Promising Young Woman's Emerald Fennell Cites Fan Fiction as Her Writing Inspiration
When it comes to writing a script, not every method is the same. Some choose isolation in order to get the script done, while others throw themselves into research to make their work authentic. For Promising Young Woman's writer and director Emerald Fennell, her method includes music and years' worth of work. "I basically approach all writing the same way," Fennell told POPSUGAR. "I write it all in my head completely for years, and then I just transcribe it at the end once it's done. So, I'm basically staring at a wall for years, listening to music."
Promising Young Woman sees Carey Mulligan as Cassie Thomas, the titular promising young woman, who deals with trauma from her past while leading a double life. It also stars Bo Burnham, Alison Brie, Clancy Brown, Jennifer Coolidge, Connie Britton, Laverne Cox, Adam Brody, Max Greenfield, and Christopher Mintz-Plasse. Fennell wrote and directed the project on her own, and as an actor herself, she wanted to make sure the set was run the same way she would've liked if the roles were reversed. "I've always felt most comfortable when it's fun and [there's] a company of people," she divulged. "I felt very strongly that everyone, particularly actors, do their best work when they feel supported. And that if they up f*ck up or drop a line, it's fine. So, that's what I tried to do on Promising Young Woman."
"I felt very strongly that everyone, particularly actors, do their best work when they feel supported."
In the film, Mulligan's Cassie leads a double life in order to right the wrongs caused by the death of her best friend, and there's a reason there's a disconnect between her and the audience. "The thing about Cassie is that she's completely traumatized, and [she's] traumatized people who are in cycles of addiction or self-harm, which is very much how I see her," Fennell explained. "No matter how much we admire them, how much we like them, how much we think they are funny, we might not like them all the time, and I think that's really important because we've all had times in our lives where we were profoundly unlikable, and I still think it's a rare thing to see in male and female protagonists."
Cassie isn't the only "unlikeable" protagonist in Fennell's life, as she plays the woman we love to hate on Netflix's The Crown, Camilla Shand. "I think the character of Camilla is really interesting, because to me, she's a completely ordinary woman who wants to have an ordinary life and who has unfortunately fallen in love with somebody whose life is in no way normal," she divulged. "There's no comparison to the life that these people in this TV series lead. None of us can be like, 'Oh, it's a bit like when I . . . ' What I think creator Peter Morgan is so brilliant about doing is he humanizes every single person on [The Crown]. I think every character who's on it is trying their best under extraordinary circumstances."

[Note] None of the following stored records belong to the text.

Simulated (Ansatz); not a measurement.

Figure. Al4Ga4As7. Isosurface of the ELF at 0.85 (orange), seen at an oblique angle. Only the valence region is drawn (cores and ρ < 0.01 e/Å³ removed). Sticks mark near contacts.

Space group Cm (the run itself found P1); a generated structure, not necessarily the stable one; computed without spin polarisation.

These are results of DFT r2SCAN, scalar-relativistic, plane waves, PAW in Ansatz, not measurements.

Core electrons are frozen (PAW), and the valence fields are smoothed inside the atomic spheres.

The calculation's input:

While Fennell may have been nervous about making her directorial debut with Promising Young Woman, she knew she could count on friends Jessica Knappett and Phoebe Waller-Bridge for advice. "I was so lucky to have such a support network of amazing women," she revealed. "I think there's still this idea that people have to be competitive, particularly women. However, I think that I've been able to do all of these things because I was given so much confidence by these other women who'd done things before me and who were just wonderful sounding boards."
Besides her support network, she's also grateful for the changes Hollywood has been making. "This year has proved that people want diverse stories from diverse storytellers," she added. "It's wonderful that then producers, networks, and studios realize that actually that's what people want. It's not just something they need to do to tick off a box, but rather we're all looking to see stuff we've not seen before and hear voices we've not heard."
"It's not just something they need to do to tick off a box, but rather we're all looking to see stuff we've not seen before, and hear voices we've not heard."
While working on the movie, Fennell also had a moment of self-discovery regarding her next project. "I definitely won't be able to direct anything I haven't written," Fennell said. "I don't think that I'd be very good at it. I'm so admiring of people who can direct other's work, because I think it sounds very complicated." As for what she'll be directing next, Fennell didn't have a definitive answer other than: "I would just love to do things that are story-led. I get bored very easily. So, I'd love to do very different things every time."
Fennell has written numerous books including Shiverton Hall, The Creeper, and Monsters, along with episodes for shows like Killing Eve, but she is perhaps best known for her roles as Nurse Patsy Mount on Call the Midwife and Camilla on The Crown. It's her experience in both these realms that have helped inform her decisions when it comes to writing and directing. "You're looking to find something that feels very real to you," Fennell said. "In a way, what was more helpful was writing books. Particularly, the most recent one [Monsters], which was from a first-person narrative. I think that was really helpful for Promising Young Woman."
Outside of projects like Promising Young Woman, Fennell has also had the opportunity to collaborate with Andrew Lloyd Webber and David Zippel on the musical Cinderella, which is a reimagining of the classic tale set to premiere on the West End in 2021. "Something like Cinderella is amazing because there are the three of us, and we all rely on each other," she shared. "It's so different to anything that I've done before because the music informs the story, which informs the lyrics. And actually, it's kept me completely sane during this year because we've pretty much had to use Zoom." Fennell readily admitted that working with others on a story was a new thing for her. "I'm usually pretty solitary," she explained. "And I'll just go and live in the parallel universe of the story until I think like, 'OK, there's nowhere else in this story that I haven't tried.'"
This idea of living in a parallel universe for the sake of writing started when Fennell was younger and is part of the reason she counts soundtracks as an important factor in her writing process. "I would buy those movie soundtracks and then I would write my own version of film or I would write my own episodes of Sweet Valley High or I would write the episode of Saved by the Bell where I, aged 10, would marry Zack Morris, in my head," she shared. Fennell includes these instances of fan fiction among the inspiration for her love of writing.
"That's another thing that I think people don't talk about that much," she continued. "So many people and writers I know have their life, then they have a few imaginary lives. They live in an imaginary house with an imaginary boyfriend or girlfriend with an imaginary pet, and it's set in Victorian England or they live in apartment in Paris. I've always felt that my real life just runs parallel to the imaginary ones, and they feed into each other."
Through her experience as an actor, Fennell understands the intricacies needed to get her characters across when it comes to directing. She's also able to use experiences like those on The Crown and Call the Midwife as inspiration for her own style as a director. Promising Young Woman, which premiered Dec. 25 and earned her a Golden Globe nom and an Oscar for best screenplay, is only the start of a promising directing career for Fennell, and we're already anxiously awaiting her next project.